- The Washington Times - Monday, July 28, 2003

MOSUL, Iraq — Their bright blue-and-green backpacks, red complexions and tall, angular features contrast starkly with the softly sloping hills of the golden desert landscape they trundle past.

But Yuri Bolotov and Grigory Kubaytan, two Russian hitchhikers who are among postwar Iraq’s first bona fide tourists, are here to blend in.

“Traveling for us isn’t about staying in fancy hotels and eating good food,” said Mr. Kubaytan, the more talkative of the backpacking duo. “It’s about getting involved with the people and living as they do.”

The pair, walking along a highway in this northern Iraqi city, hitched rides all the way to Mosul from their native St. Petersburg, in northern Russia, winding their way through the Caucasus and Turkey before entering Iraq.

Never a major tourist draw to begin with, postwar Iraq remains an unsafe country beset by guerrilla warfare against U.S. occupation forces, as well as carjackings and robberies along roadways and in cities.

A search of the Web site for Lonely Planet, where adventurous travelers worldwide trade tips and announce plans, turned up not a single message from anyone heading into Iraq.

But Mr. Bolotov and Mr. Kubaytan said they were not afraid.

“Hitchhiking around Chechnya was scary,” Mr. Bolotov said. “Chechnyans don’t like Russians. Iraqis, they don’t care about Russians.”

On the plus side, they said, postwar Iraq is the only country in the Arab world without a visa requirement.

Even the heat, which can reach 140 degrees in Iraq, is not a problem. “It’s nothing compared to the Sudan,” said Mr. Kubaytan, who hitchhiked through Africa on a trip that he ended after contracting malaria.

The pair met through an informal network of like-minded travelers that number about 100 in Russia. They have formed an organization called the Unknown World Project with a Web site (www.geocities.com/koubatian/index_en.htm) where they post their photos, travel experiences and appeal for donations. They even have business cards identifying each as a “traveler.”

Between the two, they’ve hoofed it through much of the Eastern Hemisphere: Malaysia, Australia, Eastern Europe, the Balkans, and a dozen other countries and regions.

This trip began June 1. After navigating their way past the blood-soaked Caucasus, they made their way through Armenia and Turkey, and finally crossed the Iraqi border at the northern city of Zakho on Friday.

They hope to hitch their way through the Iraqi countryside on a two-year journey that will lead them through Iran, Pakistan, India and eventually across the sea to North and South America.

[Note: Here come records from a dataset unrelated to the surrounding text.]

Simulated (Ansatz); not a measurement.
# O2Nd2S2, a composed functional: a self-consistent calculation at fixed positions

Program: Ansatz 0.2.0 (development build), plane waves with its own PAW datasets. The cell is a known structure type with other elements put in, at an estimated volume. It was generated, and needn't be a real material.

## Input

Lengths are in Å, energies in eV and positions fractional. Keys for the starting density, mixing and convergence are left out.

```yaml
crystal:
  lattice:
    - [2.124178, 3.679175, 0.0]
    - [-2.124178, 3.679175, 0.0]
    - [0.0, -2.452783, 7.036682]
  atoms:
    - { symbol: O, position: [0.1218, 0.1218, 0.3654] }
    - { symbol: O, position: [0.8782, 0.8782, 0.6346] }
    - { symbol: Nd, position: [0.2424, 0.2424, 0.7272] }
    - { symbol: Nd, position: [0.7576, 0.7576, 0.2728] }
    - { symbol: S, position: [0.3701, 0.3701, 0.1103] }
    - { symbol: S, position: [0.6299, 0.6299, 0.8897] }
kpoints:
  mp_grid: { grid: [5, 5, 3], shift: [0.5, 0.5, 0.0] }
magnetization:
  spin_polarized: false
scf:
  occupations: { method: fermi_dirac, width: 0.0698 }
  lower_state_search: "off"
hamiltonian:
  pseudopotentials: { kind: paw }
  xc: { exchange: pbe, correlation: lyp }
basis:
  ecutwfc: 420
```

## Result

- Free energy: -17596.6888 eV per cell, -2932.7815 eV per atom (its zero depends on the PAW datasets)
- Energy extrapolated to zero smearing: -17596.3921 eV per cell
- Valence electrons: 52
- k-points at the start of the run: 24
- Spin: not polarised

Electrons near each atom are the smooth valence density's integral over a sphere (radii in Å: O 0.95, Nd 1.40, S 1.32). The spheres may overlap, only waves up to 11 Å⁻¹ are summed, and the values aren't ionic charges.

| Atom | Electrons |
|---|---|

Mr. Kubaytan, 27, trained as an economist, and Mr. Bolotov, 38, a marine navigator and athletic trainer, both quit their jobs before they hit the road. “I usually get a job for six months, save up some money, quit and travel,” Mr. Kubaytan said.

Living out of a tent and eating food provided by kind strangers, they said they don’t need much money for this kind of travel. On this trip, Mr. Kubaytan brought a little more than $300 in cash and Mr. Bolotov started with $200. Between them, they have less than $300 left.

“We don’t need money,” Mr. Kubaytan said. “The only things we need money for are visas. Visas are expensive.”

Life out of a backpack is simple: Their supplies include some clothes, sleeping bags and mats, snacks, a water boiler, and a few Band-Aids they call a first-aid kit.

Their only souvenirs are the music cassettes of the countries they visit and photos taken with a digital camera they brought along.

They take any opportunity to bathe. Treated to lunch by another foreign visitor to Iraq, they scrubbed themselves clean in the bathroom of a hotel restaurant.

They conceded knowing little about the geography or history of Iraq. Mr. Bolotov, told that it might not be safe to hitchhike through former Saddam strongholds such as Tikrit or Samarra, meticulously copied a makeshift map of Iraq onto a napkin at a restaurant.

“Babylon, yes,” he said. “Where is Babylon? We have to go there.”

On such trips, they often ask locals whether they can stay in their homes. Or they try to beg floor space from relief organizations where they can spread their sleeping bags.

Getting rides is the easy part, they said. They merely wait for curious drivers to slow down and question the distinctive pair. Or they wave down vehicles and ask for lifts. “Trucks or tractors, we don’t care,” Mr. Bolotov said.

The hard part, they said, was thinking about home.

Mr. Bolotov began hitchhiking obsessively three years ago, part of a radical makeover of his life after a nasty divorce.

Mr. Kubaytan began hitchhiking in 1997, just as he entered the trials of adulthood.

“I wanted to feel like I had an extraordinary life,” he said. “When I’m at home, I feel so normal and ordinary. When I’m traveling I feel special, like my life has purpose and meaning.”